Like so many of the other injury fill-ins and replacements, Cameron Maybin has done more than anyone could have expected. The purpose of acquiring him was to bridge the gap while Aaron Judge, Aaron Hicks, and Giancarlo Stanton were on the mend. After that, the expectation was that he’d be off to baseball purgatory: designation for assignment. Instead, Maybin has survived the returns of Hicks and Stanton. For good reason: in 128 plate appearances, the veteran outfielder owns a 135 wRC+ while providing defensive versatility.
Maybin’s play made it easier to demote outfielders Clint Frazier and Mike Tauchman, though those two also had options to spare. Given Maybin’s major league tenure, he can’t simply be stashed in Scranton. Now, with Judge’s return looming by the end of this week, could Maybin be the hard luck odd man out? Other teams would certainly be happy to have him, if so.
As it stands, the Yankees are carrying a three man bench: Austin Romine, Gio Urshela, and Brett Gardner. That means they’ve chosen to run with an eight man bullpen, which is partly because they are using an opener instead of a true starting pitcher every fifth day. To keep Maybin around, they’ll have to drop a twelve pitchers.
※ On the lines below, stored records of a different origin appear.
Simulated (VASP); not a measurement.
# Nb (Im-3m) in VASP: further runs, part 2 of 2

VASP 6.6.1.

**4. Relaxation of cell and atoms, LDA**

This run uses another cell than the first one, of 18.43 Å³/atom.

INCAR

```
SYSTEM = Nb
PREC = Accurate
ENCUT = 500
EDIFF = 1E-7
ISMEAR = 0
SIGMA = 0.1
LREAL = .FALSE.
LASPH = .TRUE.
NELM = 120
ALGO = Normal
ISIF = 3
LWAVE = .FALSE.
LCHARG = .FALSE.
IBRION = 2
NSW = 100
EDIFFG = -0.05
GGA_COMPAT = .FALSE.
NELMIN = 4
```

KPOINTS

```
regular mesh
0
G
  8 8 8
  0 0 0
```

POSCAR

The way I see it, there are two routes the Yankees can go in order to slim its pitching staff. One is to finally cut ties with Luis Cessa. The other is to option Jonathan Holder or Nestor Cortes and make frequent use of the Scranton shuttle when the bullpen is worn out.
Letting Cessa Go
There’s a pretty easy case to move on from Cessa. First and foremost, his performance has been bad. Since his rookie season in 2016, his ERA has progressively gotten worse: 4.35, 4.75, 5.24, and 6.10 this year. And, aside from what appears to be an anomalous 2018 FIP (3.74), every other campaign has featured a ghastly FIP of 5.52 or worse. Simply put, Cessa is not a good pitcher. Look, every team needs a guy to eat garbage innings, but Cessa struggles to even do that. In his last outing, he relieved CC Sabathia while already down 6-1. His job was to eat innings since the Yankees were using an opener the next day. Instead, Cessa allowed four runs in one inning. The Yankees really needed him to eat a couple of frames and he failed to do so, as seems very common for him.
Performance aside, the Yankees have in-house replacements for Cessa’s role. Cortes and David Hale fit the long-relief profiles just fine, making Cessa a bit redundant. Plus, Cortes and Hale have actually pitched admirably.
The Scranton Shuttle Option
Of course, there’s an alternative to letting Cessa go should the organization’s inexplicable infatuation with him continue. If necessary, the Yankees can option Cortes and Jonathan Holder to Triple-A to make room for Maybin. Holder’s been pretty bad himself and could merit the demotion anyway, though his track record is far better than Cessa’s. Meanwhile, Cortes could get the “bulk” of innings after Chad Green opens tonight, which could result in Cortes getting shipped out.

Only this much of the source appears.